Trailer Talk – Rogue One: A Star Wars Story

I don’t know about you, but the Star Wars film I’ve been most looking forward to isn’t the one being directed by JJ Abrams, Rian Johnson, Josh Trank, or Colin Trevorrow. I’ve been excited about the Gareth Edwards-helmed Rogue One: A Star Wars Story. Edwards’ Godzilla was my second-favorite film of 2014 in large part because of how deftly he communicated scope using both image and sound, skills which should serve him well with a Star Wars film. This sense of scope in Godzilla is essential to the theme of the film – that there is something out there, a god perhaps, that’s more mighty than we can imagine, and when we encounter him/her/it the best we can do is stand mouth-agape in wonder. I appreciated how Edwards presented Godzilla as a being beyond right and wrong or in the grey area between them, and I thought he did a great job showing how humanity is naturally unsettled by such a being. Godzilla is a complicated film both anthropologically and theologically, and it’s a terrifically entertaining blockbuster to boot.

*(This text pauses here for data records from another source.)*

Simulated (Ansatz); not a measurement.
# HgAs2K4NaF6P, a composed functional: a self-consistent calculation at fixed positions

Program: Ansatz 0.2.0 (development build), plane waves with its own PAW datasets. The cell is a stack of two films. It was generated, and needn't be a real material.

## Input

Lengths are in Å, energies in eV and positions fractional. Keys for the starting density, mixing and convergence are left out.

Edwards didn’t reference Godzilla at the time, but in a Star Wars Celebration panel last April, Edwards said that Rogue One is (paraphrased by “a war film that examines the grey area between the heroes and the villains – good guys can be bad guys and bad guys can be good.” Edwards went on to say that Rogue One “comes down to a group of people without magical powers. God isn’t coming to save us” (emphasis mine). Ostensibly, Rogue One: A Star Wars Story explores the similar thematic territory to what Edwards explored in Godzilla.

So I’ve been anticipating the trailer for the film, and it does not disappoint. The trailer gives us what we already knew – that this is a film about the rebel spies who steal the plans for the Death Star that the rebels use in the first Star Wars film to find the space station’s weakness and destroy it. It also gives us what we should expect after seeing The Force Awakens – a female protagonist, a multi-cultural cast, and a few touchstone images (a star destroyer, storm troopers, AT-ATs, the Yavin 4 Base, a trash can droid, the costumes) to make us go, “Yeah! This is Star Wars again!” Indeed it is.

Also of note, notice what they’ve done visually to set this film in the time immediately before Star Wars: A New Hope. The clips have a grainy texture as if they were shot on film in the 1970s. Rogue One was actually shot with an Arri Alexa 65, a digital camera, so that grain is a choice meant to put the audience in a time before digital photography. Notice the hairstyles as well. They are vintage 1970s, all swooping bangs and clear parts. This doesn’t just look like Star Wars as we’ve come to know it. It looks like the Star Wars that we used to know.

Finally, does the trailer insinuate that Edwards was actually able to explore the complicated anthropological and theological themes he explored in Godzilla? It’s hard to tell. Trailers never do more than insinuate, and as we learned with the Suicide Squad trailers, they can be reshaped to communicate something very different than what the films might actually be.

I do have hope though, because Jyn Erso’ character arc in the trailer begins with her as a selfish, Han Solo-like scoundrel, moves her into helping the Rebellion, shows her fighting against the Empire, and then leaves her having to decide what kind of person she’s going to become in light of all she’s seen and done. Rogue One: A Star Wars Story seems to be about how situations in our lives shape us morally. It appears to be about the grey area between right and wrong and how we navigate it. Most tellingly, the music as the trailer ends lays “The Skywalker Theme” (the good) over the “The Imperial March” (the bad), suggesting that Jyn Erso is somewhere in between. (I excerpted the overlayed themes, and you can hear them below.)

Will the absence of the Jedi, the “gods,” as Edwards put it, play a part in Erso and the other characters’ decisions? We’ll see. Rogue One: A Star Wars Story will be in theaters this December.